Around 5,500 firms registered in the UK rely on the European Union’s passporting rights for the financial services sector, and they turn over about £9 billion in revenue. That is the universe of companies whose future is threatened when Britain leaves the European Union.
According to new figures from the Financial Conduct Authority, released by the House of Commons’ Treasury Select Committee, 5,476 UK firms have at least one passport that allows them to do business in other EU and European Economic Area nations. Many firms hold several passports, meaning that the total number in the UK stands at 336,421.
The loss of passporting rights following Brexit is probably the biggest fear in the City of London right now. If the passport is taken away, then London could cease to be the most important financial centre in Europe, costing the UK thousands of jobs and billions in revenues.

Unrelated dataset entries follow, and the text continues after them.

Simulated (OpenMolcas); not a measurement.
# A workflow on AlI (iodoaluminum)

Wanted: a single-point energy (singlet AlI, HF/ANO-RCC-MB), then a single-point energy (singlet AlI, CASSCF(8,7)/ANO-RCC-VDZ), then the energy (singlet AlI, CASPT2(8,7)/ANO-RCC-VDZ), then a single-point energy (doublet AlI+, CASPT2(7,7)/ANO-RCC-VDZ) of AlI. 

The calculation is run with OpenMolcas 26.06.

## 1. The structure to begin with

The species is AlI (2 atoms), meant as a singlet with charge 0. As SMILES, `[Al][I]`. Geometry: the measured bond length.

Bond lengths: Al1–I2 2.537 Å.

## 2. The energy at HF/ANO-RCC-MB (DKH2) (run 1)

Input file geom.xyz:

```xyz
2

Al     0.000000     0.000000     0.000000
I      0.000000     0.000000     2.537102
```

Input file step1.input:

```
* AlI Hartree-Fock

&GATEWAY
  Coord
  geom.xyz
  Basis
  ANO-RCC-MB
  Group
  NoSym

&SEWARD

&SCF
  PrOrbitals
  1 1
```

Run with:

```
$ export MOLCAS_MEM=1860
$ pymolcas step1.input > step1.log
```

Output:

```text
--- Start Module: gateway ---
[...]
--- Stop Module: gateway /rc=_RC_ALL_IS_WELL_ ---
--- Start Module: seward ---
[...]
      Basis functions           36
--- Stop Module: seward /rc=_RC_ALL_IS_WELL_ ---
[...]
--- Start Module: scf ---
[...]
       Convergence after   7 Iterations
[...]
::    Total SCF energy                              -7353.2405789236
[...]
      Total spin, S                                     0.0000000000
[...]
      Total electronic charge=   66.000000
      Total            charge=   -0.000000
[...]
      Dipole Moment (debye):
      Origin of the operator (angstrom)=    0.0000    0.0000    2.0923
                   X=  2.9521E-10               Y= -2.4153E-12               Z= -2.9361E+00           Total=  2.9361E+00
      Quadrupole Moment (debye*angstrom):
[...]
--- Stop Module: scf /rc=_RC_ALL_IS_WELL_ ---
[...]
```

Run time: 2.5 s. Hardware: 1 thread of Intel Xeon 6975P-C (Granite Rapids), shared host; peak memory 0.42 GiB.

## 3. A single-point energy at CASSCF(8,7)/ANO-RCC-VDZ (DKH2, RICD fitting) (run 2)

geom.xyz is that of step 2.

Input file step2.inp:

According to the Financial Times, estimates in the City suggest that roughly £9 billion of investment banking and capital markets revenue could evaporate if Britain loses its passporting rights.
“The business put at risk could be significant,” Treasury Select Committee chairman Andrew Tyrie said in a statement on Tuesday. Tyrie noted that Britain will need to come up with an entirely new solution to the problem of possibly losing the passport, saying:
“None of the current off-the-shelf arrangements can preserve existing passporting arrangements, while giving the UK the influence and control it needs over financial services regulation as it develops. Efforts to secure an appropriate arrangement for UK-based firms will be one of the most challenging aspects of the negotiations about the UK’s future relationship with the EU.”
“No doubt the hard grind of establishing what best protects UK interests is already underway. This issue needs to be right at the top of the in-trays of the Chancellor, the Governor of the Bank of England, and the UK’s lead negotiators,” Tyrie continued.
Banks could move to Paris, Frankfurt or Dublin
Current EU law allows European banks to operate branches in the UK that do not need to be separately capitalised from the parent company abroad. Similarly, non-EU banks, such as those from the US or Asia, can use their London subsidiary to sell services to clients across the EU. This has allowed London’s financial centre to act as a hub for global firms looking to do business in the EU.
The use of this bank “passport,” which allows banks in London to access the EU single market of 28 nations (including the UK), could be one of the rights the UK loses in the British exit from the EU. Other financial centres in the EU, such as Dublin, Frankfurt or Paris, could take over London’s hub role if the UK loses its passport.
It is now looking increasingly likely that passporting rights are going to be a huge issue of contention in any Brexit negotiations. On Monday, the chief of Germany’s Bundesbank, Jens Weidmann warned that the UK won’t get a special deal from the EU on the passports, and will need to allow free movement of citizens from EU nations, if it wants to keep them.
Weidmann told The Guardian that “passporting rights are tied to the single market and would automatically cease to apply if Great Britain is no longer at least part of the European Economic Area.”